Business
Overcoming challenges is part of the success
Theresa Forster, a social media influencer and model from Germany, is living out her dream, but she is the first to acknowledge that challenges must be overcome in order to succeed.
Accepting that certain people are too judgmental of those in her profession was one of the obstacles she claimed she had to learn to overcome: “People should stop criticizing every single thing we do and learn to let us live life the way we want,” she said. “We are simply human beings with feelings.” According to Forster, it is often difficult to be constantly examined by the public and to not feel like a target all the time. “Having to constantly defend ourselves is very exhausting.”, she said.
She noticed that she had learnt to move past her regrets regarding her career: “I should have started earlier. I always followed the advice of those around me when I first started out, and they made fun of me. Even my parents did.”, she affirmed. “They just didn’t take me seriously, so it took me a lot of time to get things moving. But from the day I started, I became successful very fast.” Attempting to change people’s perceptions about those in her industry, has been another issue for her. Some people behave this way because they think her work field is easy.

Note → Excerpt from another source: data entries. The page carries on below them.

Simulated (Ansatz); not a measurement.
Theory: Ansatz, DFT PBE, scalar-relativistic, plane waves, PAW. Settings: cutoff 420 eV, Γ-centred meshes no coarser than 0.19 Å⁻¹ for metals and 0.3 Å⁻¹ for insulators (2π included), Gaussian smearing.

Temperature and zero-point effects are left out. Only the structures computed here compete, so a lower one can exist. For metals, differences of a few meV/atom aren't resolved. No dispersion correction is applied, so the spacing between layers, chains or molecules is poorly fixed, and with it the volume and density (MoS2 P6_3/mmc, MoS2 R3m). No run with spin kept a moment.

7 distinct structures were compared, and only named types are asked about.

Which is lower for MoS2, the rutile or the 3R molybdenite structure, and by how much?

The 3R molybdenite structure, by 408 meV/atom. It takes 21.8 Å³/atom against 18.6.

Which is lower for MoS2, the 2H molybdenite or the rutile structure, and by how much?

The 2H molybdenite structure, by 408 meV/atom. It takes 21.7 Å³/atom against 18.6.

“It is not all about snapping pictures, receiving gifts, and looking pretty. If you want to succeed in this profession, there is much more to do.”, she remarked.
“Generally, clients pay us based on the number of views and reach we generate, so we need to get those figures every day. That is difficult and can put a lot of pressure on you.”, she said that in addition to the daily competition influencers face, it is a constant challenge to add value to the lives of her followers. Otherwise, she warned: “People would get tired of you and soon forget about you. This work therefore comes with a lot of psychological pressure.” Like everyone else, influencers experience periods of excitement and interest in daily life that eventually fade. In other words, great stuff doesn’t necessarily come along every day but however, Forster points out that it is her job to sometimes create something out of nothing.
“It is completely normal to move through life phases and their ups and downs. Sometimes you need some time to rest, and you just feel like lying in bed or sometimes you just don’t feel well, but there cannot be any days off if Instagram is your primary source of income and you take it seriously. You push yourself in order to move forward.”
In her opinion these are the reasons many influencers turn to fake drama and telling lies to produce engaging content. However, she discovered more truthful and creative ways to get her content out there: “For some in this industry, fake publicity is better than no publicity. But not for me. If you want to remain successful in this game, you have to think in the long term. And that doesn ́t mean to cause drama every day but creating content which adds true value to people’s lives” she said.
Business
How Technology Drives Value Creation in Private Equity
How technology drives value creation in private equity is now one of the most actively debated topics among institutional investors and fund managers. A decade ago, technology was largely a cost center in PE-backed companies. Today it sits at the center of margin improvement, revenue growth, and exit multiple expansion. Firms that figured this out early are generating better returns with less reliance on financial engineering.
The shift happened for a practical reason. As interest rates rose and deal multiples compressed, financial leverage stopped doing the heavy lifting. Operational improvement became the primary value creation lever. Technology accelerated what was possible within the ownership period.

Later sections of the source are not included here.